Re: [Question] why not flush device cache at _vg_commit_raw

Zdenek Kabelac <zdenek.kabelac@xxxxxxxxx> · Wed, 24 Jan 2024 13:35:49 +0100

Dne 24. 01. 24 v 12:58 Anthony Iliopoulos napsal(a):
On Tue, Jan 23, 2024 at 06:50:01PM +0100, Zdenek Kabelac wrote:
Dne 23. 01. 24 v 17:42 Demi Marie Obenour napsal(a):
On Mon, Jan 22, 2024 at 03:52:57PM +0100, Zdenek Kabelac wrote:
Dne 22. 01. 24 v 14:46 Anthony Iliopoulos napsal(a):
On Mon, Jan 22, 2024 at 01:48:41PM +0100, Zdenek Kabelac wrote:
Dne 22. 01. 24 v 12:22 Su Yue napsal(a):
Hi lvm folks,
      Recently We received a report about the device cache issue after vgchange —deltag.
What confuses me is that lvm never calls fsync on block devices even at the end of commit phase.

IIRC, it’s common operations for userspace tools to call fsync/O_SYNC/O_DSYNC while writing
critical data. Yes, lvm2 opens devices with O_DIRECT if they support , but O_DIRECT doesn't
provide data was persistent to storage when write returns. The data can still be in the device cache,
If power failure happens in the timing, such critical metadata/data like vg metadata could be lost.

Is there any particular reason not to flush data cache at VG commit time?

Hi

It seems the call to 'dev_flush()' function got somehow lost over the time
of conversion to async aio usage - I'll investigate.

On the other hand the chance here of losing any data this way would be
really really very specific to some oddly behaving device.

There's no guarantee that data will be persisted to storage without
explicitly flushing the device data cache. Those are usually volatile
write-back caches, so the data aren't really protected against power
loss without fsyncing the blockdev.

At technical level modern storage devices 'should' have enough energy held
internally to be able to flush out all the caches in emergency cases to the
persistent storage. So unless we deal with some 'virtual' storage that may
fake various responses to IO handling - this should not be causing major
troubles.

This is only true for enterprise storage with power loss protection.
The vast majority of Qubes OS users use LVM with consumer storage, which
does not have power loss protection.  If this is unsafe, then Qubes OS
should switch to a different storage pool that flushes drive caches as
needed.

 From lvm2 perspective - there are first written metadata - then there is
usually a full flush of all I/O and suspend to the actual device - if there
is any device already active on such disk -  so even if there would be no
direct flush initiated by lvm2 itself - there is going to such on whenever
we update existing LVs.

Can you elaborate on that? Flushing IO does not imply flushing of the
device cache, but it is not clear what you mean by "suspend" here.

i.e. when you create a snapshot of an LV - the origin LV is being suspended,
so this operation goes with   'flush & fsfreeze' request.
Basically we skip these suspend flags only for 'device extension' where we 
intentionally do not want to flush all data - but we need to know think though 
some cases and how to properly submit fsync() for them.

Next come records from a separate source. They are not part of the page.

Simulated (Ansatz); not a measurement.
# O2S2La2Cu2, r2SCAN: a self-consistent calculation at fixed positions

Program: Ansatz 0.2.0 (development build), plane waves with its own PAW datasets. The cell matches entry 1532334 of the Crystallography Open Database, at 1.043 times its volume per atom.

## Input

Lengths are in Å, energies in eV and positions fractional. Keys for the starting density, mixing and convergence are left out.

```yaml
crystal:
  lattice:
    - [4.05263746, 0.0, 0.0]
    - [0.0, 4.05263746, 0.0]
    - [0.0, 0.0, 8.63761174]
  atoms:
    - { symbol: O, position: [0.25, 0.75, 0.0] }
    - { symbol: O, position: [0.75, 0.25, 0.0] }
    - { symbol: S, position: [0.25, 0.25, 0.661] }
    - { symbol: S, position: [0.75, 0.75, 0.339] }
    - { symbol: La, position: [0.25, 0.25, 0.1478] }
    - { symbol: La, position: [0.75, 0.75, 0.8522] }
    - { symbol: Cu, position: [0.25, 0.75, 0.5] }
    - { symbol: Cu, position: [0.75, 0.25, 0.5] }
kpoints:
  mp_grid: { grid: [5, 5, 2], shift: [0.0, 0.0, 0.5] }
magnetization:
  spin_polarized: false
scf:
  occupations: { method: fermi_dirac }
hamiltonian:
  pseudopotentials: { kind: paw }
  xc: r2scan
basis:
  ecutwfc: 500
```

We also may likely need to extend this also to some files maintained by lvm2
where we may likely go with fdatasync().

There is usually a stream of cache flushing operation whenever i.e.
thin-pool is synchronizing metadata or any app running of device is
synchronizing its data as well.

We cannot make any assumptions about what processes may be running and
if they are actually doing fsync on the partition. Also, on devices that
support FUA, data integrity operations are optimized by leveraging that
and global device cache is elided.

Note - it's not that we would want to depend on them. All I mean by this is - 
that in practice the race-window where the potential data remains only in 
disk's cache is very small - that's also likely the reason why we have not 
spotted it yet.

In our case this came in because LV tag manipulation wasn't properly
persisted in some HA failover scenario, but definitely not resulted to
actual data loss.

I'd be very interested in the more detailed description of this scenario how 
it's been observed and whether we can manage to write some simulation for this 
in our test suite  with monitoring via i.e. perf or something like this.

An alternative to fsync on the blockdev would be to do open the device
with O_DSYNC or submit io with RWF_DSYNC so that all writes are flushed
to the storage medium.

I guess our dev_flush() function is mostly handling all those cases properly
with the use of  ioctl(BLKFLSBUF).
The only problem is - it's usage somehow vanished - and even in the past it's 
been  basically used only for non-direct usage so likely still not correct.

Regards

Zdenek